AS: Last year was an exceptional year for real estate logistics for multiple reasons, one of which was a very strong occupational market, including high tenant demand, continuous growth of e-commerce, limited supply and low vacancy rates, which in most core markets are at sub-frictional levels.

From an investment point of view, the transactional volumes reached the highest level ever on record, in part because it included several platform transactions. However, even if we exclude these, the transaction volumes were still above the long term average as we continue to see an increased depth in the market and appetite for the logistics sector from investors.

E-commerce is a now one of the key demand drivers for logistics space. There is an interesting analysis by Prologis whereby they estimated the impact of traditional retail vs e-commerce on logistics demand. They compared €1 billion spent through a shop and €1 billion spent through a website. They found that selling products through a website resulted in about three times more need for warehouse space as opposed to the same goods moving through a conventional shop. This is because online sales have additional steps in the supply chain and the warehousing network is more complex.  To put it simply, as we shop more online, there is an increasing need for logistics space.

There is currently no single country where demand from e-commerce is waning or even stable. Taking the UK as example, which has among the most advanced e-commerce networks, the volume of online sales continues to grow on a yearly basis and forecasts are for consumers to shop more online. In comparison, Romania which has the lowest internet usage and the lowest e-commerce activity, has a lot of growth potential. So companies are really benefitting from consumers changing their shopping habits.

Vincent Robion
Vincent robion, Head of Research logistics europe

What positives can you take from the report?

VR: In terms of Spain and the Netherlands , if we go back to 2004 these two countries were coming out of a recession. In 2015, they had a significant increase in the market, then again in 2016 and now it is really at full strength. When we analyse the market we have to take a wider view, Spain and the Netherlands have bounced back after some difficult years and have now recorded some of the strongest market increases over the past two years in Europe.

What are your predictions for the European logistics sector in 2018?

VR: After an exceptional increase in 2017, the investment market is expected to recuperate regular levels across Europe. I think whilst it will naturally go down, we will still be above the average market volumes, so it’s still going to be a good year.

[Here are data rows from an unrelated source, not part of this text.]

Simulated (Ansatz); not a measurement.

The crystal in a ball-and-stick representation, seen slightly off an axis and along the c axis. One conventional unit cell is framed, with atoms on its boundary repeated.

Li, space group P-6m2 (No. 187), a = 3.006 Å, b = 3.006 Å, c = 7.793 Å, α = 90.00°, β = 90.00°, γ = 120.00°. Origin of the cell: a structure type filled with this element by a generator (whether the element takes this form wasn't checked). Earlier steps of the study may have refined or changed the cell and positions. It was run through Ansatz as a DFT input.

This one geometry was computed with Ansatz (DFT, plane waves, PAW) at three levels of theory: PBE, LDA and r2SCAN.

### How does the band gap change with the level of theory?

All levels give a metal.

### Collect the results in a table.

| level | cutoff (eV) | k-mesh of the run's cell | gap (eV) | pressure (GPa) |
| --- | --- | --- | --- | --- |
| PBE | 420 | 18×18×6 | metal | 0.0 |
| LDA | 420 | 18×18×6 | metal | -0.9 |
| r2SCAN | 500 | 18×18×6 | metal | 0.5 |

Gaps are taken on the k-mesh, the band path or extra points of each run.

AS:  Very positive. I think the development of the logistics sector as a core asset class will continue to go from strength to strength, supported by both occupational and investment markets. Parties which sold large portfolios last year are now building their new portfolios and we have newcomers in the market from Asia, Africa and North America, who are looking to build their platforms. The overall depth in the market is increasing and it is also encouraging to see various risk profiles competing in the market. I think there will be an increased range of opportunities on the market in 2018, but I can’t see how it will be sufficient to satisfy the entire demand, so it is quite likely that competition will continue.

Can the logistics sector cope with this increased demand? Is it sustainable?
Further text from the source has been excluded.